Asimov’s, February 2003

Note: This post was imported from an old content-management system, so please excuse any inconsistencies in formatting.

"Breeding Ground" by Stephen Baxter
"Elephant" by Simon Ings
"Perfect Pilgrim" by Jim Grimsley
"Freefall" by Michael Bateman
"Suitable for the Orient" by Karen Traviss
"The Grass and Trees" by Eliot Fintushel

"Breeding Ground" is a further story set in Steven Baxter‘s long-running Xeelee universe. Humanity, at war with the alien Xeelee, has embarked on a galaxy-wide spurt of colonization called the Third Expansion, and makes use of the vast living starships called Spline. When a human weapons emplacement on a Spline is destroyed, the handful of survivors must retreat into the body of the Spline and try to survive. I have not read many of the stories and novels set in the Xeelee universe, so I am impressed by Baxter’s ability to evoke a suitably broad temporal and physical scale in the restricted compass of a short story. I found the affirmation of humanistic values at the end of the story somewhat at odds with the values seemingly asserted by the broader setting, but perhaps this is a consistent idea throughout the series.

Like his "The Convert" in the December 2002 issue, Simon Ings‘ "Elephant" explores the idea of giving people new sensory apparatus. Saul, a synaesthete, joins a research project that is trying to widen the human visual range. Saul hopes to revive his fading synaesthetic senses, but the stress of the project destroys his marriage and drives him into isolation. This story impressed me more than its predecessor, with strong relationships between the characters driving the narrative forward. Ings uses a fragmented style, so that, while the plot is fairly straightforward, the connections between the brief narrative sections are not readily apparent. Like the protagonist, we must work to make sense of the world of the story.
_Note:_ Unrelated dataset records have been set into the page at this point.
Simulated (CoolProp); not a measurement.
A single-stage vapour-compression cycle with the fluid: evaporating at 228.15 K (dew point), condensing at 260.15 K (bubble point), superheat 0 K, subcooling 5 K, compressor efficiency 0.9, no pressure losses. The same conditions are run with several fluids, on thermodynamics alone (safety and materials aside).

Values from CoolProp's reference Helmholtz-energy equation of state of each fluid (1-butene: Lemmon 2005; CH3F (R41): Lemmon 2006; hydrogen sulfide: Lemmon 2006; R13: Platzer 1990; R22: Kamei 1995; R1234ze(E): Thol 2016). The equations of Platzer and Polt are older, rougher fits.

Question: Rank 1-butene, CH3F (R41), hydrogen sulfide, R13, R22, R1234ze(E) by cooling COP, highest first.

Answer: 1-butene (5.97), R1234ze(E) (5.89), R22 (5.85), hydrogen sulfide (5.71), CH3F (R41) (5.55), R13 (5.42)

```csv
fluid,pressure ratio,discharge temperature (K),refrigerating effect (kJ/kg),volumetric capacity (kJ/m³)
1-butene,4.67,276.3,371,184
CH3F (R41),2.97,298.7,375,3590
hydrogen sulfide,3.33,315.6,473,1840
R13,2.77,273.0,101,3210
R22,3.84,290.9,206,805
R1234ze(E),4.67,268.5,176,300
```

Jim Grimsley‘s Hormling universe, the setting of his novelette "Perfect Pilgrim," is an extremely complex future of which we are given the barest glimpse here. Even though the meaning of the actions and emotions of the characters is not always accessible to the reader, Grimsley writes well enough that the story remains involving. Ess is a pilgrim to the world of Senal, where he will use the hundred days of the pilgrimage to seek his place in the world. Whatever plans he may have had are disrupted when it is suspected that he may harbor the soul of a person who knew Hanson, a messiah figure who ended an ancient war between machines and humans. The Hormling universe seems immensely rich from this brief glance; it will be interesting to see whether Grimsley is able to maintain this depth and complexity as more of the universe is revealed.

A first sale in this issue is Michael Bateman‘s "Freefall," a tale of extreme sports, in this case freefalling, jumping from high places attached to climbing rope. Annie’s husband Cal is a champion of the sport, now retired, until the Zero-G company persuades him to try for the first successful jump on Jupiter. Annie has never felt comfortable with Cal’s vocation, and this jump strains their marriage to the breaking point. Though he tells the story from Annie’s perspective, Bateman manages to make both Annie and Cal sympathetic and their positions understandable, so that the collapse of their marriage seems the result of incompatible values rather than either one’s fault. The arc of the story, however, is too easy, the ending too pat and too eager to provide "closure" for Annie. I am grateful, however, that the author avoided emphasizing the obvious analogy between the physical strains of Cal’s sport and the psychological strains of their marriage.

Colonialism and its legacy has always been a fruitful subject for science fiction, though it serves mostly as a veneer in Karen Traviss‘ "Suitable for the Orient." Frank, a second-rate doctor on a colony world, spends most of his time, when not drunk, vainly trying to cure the ailments of the minkies, as the natives are called. When a teenaged colonist kills a minkie, the doctor finds himself caught in the three-way struggle between the colonists, the minkies, and the military peacekeepers. Traviss captures the backwater feel of the colony world well, making effective use of the imposed isolation of relativistic space travel. As in "Freefall," the note of closure at the end feels artificial, and the story tends to hew closely to genre conventions. Nevertheless, it’s well told and Traviss has a knack for drawing characters.

The woman in the bar tells a story about a kid who turns into a tiger, claws up his sister. When she comes to he’s gone, nothing but a handful of fur left. So begins Eliot Fintushel‘s strange and fine novella "The Grass and Trees," in which the previously unknown relationship between higher mathematics and shape shifting is plumbed. Milo is the boy who turned into a tiger, Dede his sister, and when she finds out where her brother is, Dede comes to take him back. Dede is an "operator," which means she can’t shift herself, but can control those who can. Milo is the most powerful shape shifter in the world. In the middle of this mess is Roberta, the woman in the bar, who just wants to start over and give her four-year-old daughter a home. Fintushel possesses one of the most singular voices in the genre at the moment, reminiscent of R.A. Lafferty and Avram Davidson; like those writers, he refuses to tell a story in any manner other than his own.